Analysis: The waste in question arose from polyurethane foam cakes manufactured from duty-paid polyol and isocyanide, and the cakes were only intermediate products used in the manufacture of the final articles. The condition in the exemption notification requiring the waste to arise from goods on which excise duty or additional duty had already been paid was satisfied in substance, because the raw materials had suffered duty and the captively consumed intermediate product did not alter the duty-paid character relevant to the exemption. The absence of any specific condition in Notification No. 222/86-C.E. barring the exemption where Modvat credit had been taken also meant that such a restriction could not be imported into the notification. The reasoning adopted in earlier decisions on duty-paid inputs and exemption notifications supported this view.
Conclusion: The waste, parings and scrap were eligible for exemption under Notification No. 222/86-C.E., and the Revenue's objection based on captive consumption and Modvat credit failed.

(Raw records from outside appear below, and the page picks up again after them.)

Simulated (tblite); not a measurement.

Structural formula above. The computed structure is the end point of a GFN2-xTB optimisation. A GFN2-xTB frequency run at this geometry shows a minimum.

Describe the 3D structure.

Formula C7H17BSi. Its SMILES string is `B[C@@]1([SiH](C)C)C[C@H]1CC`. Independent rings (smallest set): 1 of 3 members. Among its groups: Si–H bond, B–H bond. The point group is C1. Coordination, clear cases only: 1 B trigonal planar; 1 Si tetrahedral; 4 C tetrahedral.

Final Conclusion: The assessee's claim for exemption was upheld and the Revenue's appeal was rejected.
Ratio Decidendi: Where an exemption notification for waste and scrap requires that the goods arise from inputs on which duty has already been paid, that condition is satisfied by duty-paid raw materials used to manufacture an intermediate product from which the waste emerges, and a Modvat-related condition cannot be read into the notification unless expressly provided.